Video report by ITV News Correspondent Richard Pallot
Climate change protesters who have stopped traffic in a series of peaceful demonstrations across London will “pause” their rebellion in a bid to achieve their political aims, as the arrest total tops 1,000.
Extinction Rebellion (XR) have announced they are switching disruptive tactics for political negotiations as they enter a second week of campaigning to have the Government declare a climate emergency.
The number of people arrested in connection with the protests has hit 1,065 and 53 people have been charged.
Police began arresting the last pocket of activists on Waterloo Bridge on Sunday evening.

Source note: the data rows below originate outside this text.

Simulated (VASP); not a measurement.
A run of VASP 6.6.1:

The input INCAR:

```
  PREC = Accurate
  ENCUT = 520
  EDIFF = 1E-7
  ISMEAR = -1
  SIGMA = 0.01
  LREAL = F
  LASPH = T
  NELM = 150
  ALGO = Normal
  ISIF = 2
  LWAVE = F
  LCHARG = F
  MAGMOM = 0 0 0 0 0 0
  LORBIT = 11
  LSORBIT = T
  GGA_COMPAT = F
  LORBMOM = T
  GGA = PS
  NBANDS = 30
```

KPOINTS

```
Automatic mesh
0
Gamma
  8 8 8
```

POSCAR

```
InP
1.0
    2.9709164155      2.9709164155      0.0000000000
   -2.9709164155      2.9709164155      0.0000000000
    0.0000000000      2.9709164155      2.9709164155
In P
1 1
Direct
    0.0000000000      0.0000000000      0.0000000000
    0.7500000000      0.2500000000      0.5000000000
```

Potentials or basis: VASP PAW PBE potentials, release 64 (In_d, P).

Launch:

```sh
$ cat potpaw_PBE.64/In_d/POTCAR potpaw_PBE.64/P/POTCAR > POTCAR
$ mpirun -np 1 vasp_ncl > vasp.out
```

The group said it will no longer hold a picnic on the Westway by Edgware Road Underground station, which would have paused traffic on the busy A-road on the last day of the long Easter weekend.
Protesters still remain around Marble Arch, where a designated protest area has been set up.
But activists were cleared from Oxford Circus on Saturday, and from the roads around Parliament Square on Sunday.
Hundreds of officers from other forces have been drafted in to help the Metropolitan Police.
Teenage activist Greta Thunberg addressed crowds at Marble Arch on Sunday evening, ahead of meeting senior British politicians next week.
The 16-year-old Swedish activist told the cheering crowd: "For way too long the politicians and people in power have got away with not doing anything at all to fight the climate crisis and ecological crisis.
"But we will make sure that they will not get away with it any longer."
She continued: "Humanity is now standing at a crossroads. We must now decide which path we want to take.
"How do we want the future living conditions for all living species to be like?
"We have gathered here today, and in many other places throughout London and across the world too, we have gathered today because we have chosen which path we want to take and now we are waiting for the others to follow our example."
Explaining the change in methods, Farhana Yamin, the group’s political circle co-ordinator, said: “Today [Sunday] marks a transition from week one, which focused on actions that were vision-holding but also caused mass disruption across many dimensions (economic, cultural, emotional, social).
“Week two marks a new phase of rebellion focused on negotiations where the focus will shift to our actual political demands."
She added the group wanted to show itself as a "cohesive long-term global force" and not "flash in the pan."
“Being able to ‘pause’ a rebellion shows that we are organised and a long-term political force to be reckoned with," she said.
Protesters have stopped traffic across the capital over the past week, including in Oxford Circus, Marble Arch and Waterloo Bridge, where a temporary garden was set up.
Police managed to successfully clear demonstrators at Oxford Circus, which was reopened to traffic on Saturday.
Officers carried out arrests on Waterloo Bridge and removed campaigners who had attached themselves to a truck.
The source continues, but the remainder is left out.